John Key nominated Sir Keith Holyoake a few weeks ago when the Herald asked all the party leaders to name their political "hero". He could not have realised how apt that comparison would turn out to be when it was published this week.
Key was just a kid in Christchurch in 1969 when Holyoake came to the city in his quest for another term. In those days the leaders held public meetings that really were open to the public. I was in my final year of high school and went along to the Civic Theatre to see live politics for the first time.
Solid citizens in suits and dress coats filled the stalls but upstairs, where I was, the audience was mostly in jeans and parkas and bristling with opposition to New Zealand's participation in the Vietnam War. Holyoake was not far into his speech before the students started to give him hell, chanting, stomping, trying to drown him out.
"You're helping me," he roared back each time the disruption reached a crescendo. "You're helping me."
I remember being perplexed. How could he imagine our hostility would do him any good when it was seen on television?

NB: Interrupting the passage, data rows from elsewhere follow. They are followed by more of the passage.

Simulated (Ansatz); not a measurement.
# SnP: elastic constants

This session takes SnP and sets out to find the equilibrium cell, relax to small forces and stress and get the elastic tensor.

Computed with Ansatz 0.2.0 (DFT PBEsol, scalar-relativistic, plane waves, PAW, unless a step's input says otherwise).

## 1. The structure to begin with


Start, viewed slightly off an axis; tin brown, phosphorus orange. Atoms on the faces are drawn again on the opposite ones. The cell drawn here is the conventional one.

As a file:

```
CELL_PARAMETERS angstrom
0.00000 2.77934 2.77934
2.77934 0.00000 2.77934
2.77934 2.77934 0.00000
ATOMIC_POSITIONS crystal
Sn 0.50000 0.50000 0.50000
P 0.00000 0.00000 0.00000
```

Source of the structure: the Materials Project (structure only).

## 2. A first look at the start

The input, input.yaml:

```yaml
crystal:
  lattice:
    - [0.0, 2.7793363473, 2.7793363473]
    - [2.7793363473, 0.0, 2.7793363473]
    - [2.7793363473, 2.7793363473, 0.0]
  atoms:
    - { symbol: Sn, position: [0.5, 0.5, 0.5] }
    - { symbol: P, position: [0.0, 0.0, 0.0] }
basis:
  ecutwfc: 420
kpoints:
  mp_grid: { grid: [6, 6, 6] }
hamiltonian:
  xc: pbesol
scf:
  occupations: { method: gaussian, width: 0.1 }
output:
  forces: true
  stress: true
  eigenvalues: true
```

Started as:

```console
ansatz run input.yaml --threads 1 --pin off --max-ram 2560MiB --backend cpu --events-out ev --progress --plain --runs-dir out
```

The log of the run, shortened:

Holyoake of course went on to win that election against the odds, becoming the only New Zealand Prime Minister of our time to win four elections on the trot.
People with short memories are calling this election the nastiest we have ever seen. Certainly it is hard to think of any precedent for the Dotcom rally in Christchurch with its mindless chant and arm thrusts, nor a "musical" contribution quite as obnoxious as a song put out this week.
Key has no need to say these things are helping him.
If this election is different from any before, the reason might be that politics has only just come of age on the internet. The internet permits words and songs to be published to a wide audience without the costs of printed or broadcast media and without the professional editing that those costs require. It means that unfair and outrageous material can more easily contaminate an election.
Politicians and journalists have been told they have to have an online presence these days if they are to reach the widest possible audience.
I'm not so sure. "Social media" is good for friends and family to keep in touch, not so good for politics.
When I look down the pipe I usually see composed work being decomposed by bile and bad language. It's a sewer. Nothing that happens down there seems to have much political impact unless the mainstream media picks it up.
Which they do, so it's easy to understand why every political leader these days wants press attaches to keep in touch with potential allies in the wildly partisan blogosphere.
But the risks are high, not only from what these characters publish but from invasions of private communications that the net cannot keep secure.
This election has shown how damaging those can be if they are taken out of their intended environment and published on television or a printed page.
Like a devilish chant or black rap humour, the email can be made into something more nasty than it probably was.
Take Kim Dotcom's admission on stage in Auckland last Sunday that he had once hacked Germany's credit rating software to hurt a Prime Minister he didn't like. "And you may have noticed, now there is another Prime Minister I don't like."
Consider what a writer like Nicky Hager could do with that statement if he wanted to make a compelling case that Dotcom was behind the hacking of Cameron Slater's email, as Slater claims. But I'm not inclined to believe it. Dotcom is a blowhard like Slater.
I believe Hager when he denies that Dotcom had any part in the crime that produced his book.
We keep hearing the hack has shown how Key's office used Whale Oil to dish dirt on his opponents but the only example given is a release of an SIS briefing note in 2011 that corrected Labour's then leader, Phil Goff, on a point of public interest.
The reports do not mention, and nor I suppose does the book, that at the time of the release, Key did not call Goff a liar.
He said, "Phil Goff is a busy man, I'm busy. People forget things. It happens."
Key cannot say that Hager's hacker is helping him but it has probably done greater damage to confidence in politics, especially among the young.
They need to remember that Hager is a relic of the Vietnam era. His attitudes, suspicions and paranoia have hardly changed since that time.
He has discovered one or two conversational indiscretions and built them into a portrayal of politics that is deeply, despicably wrong.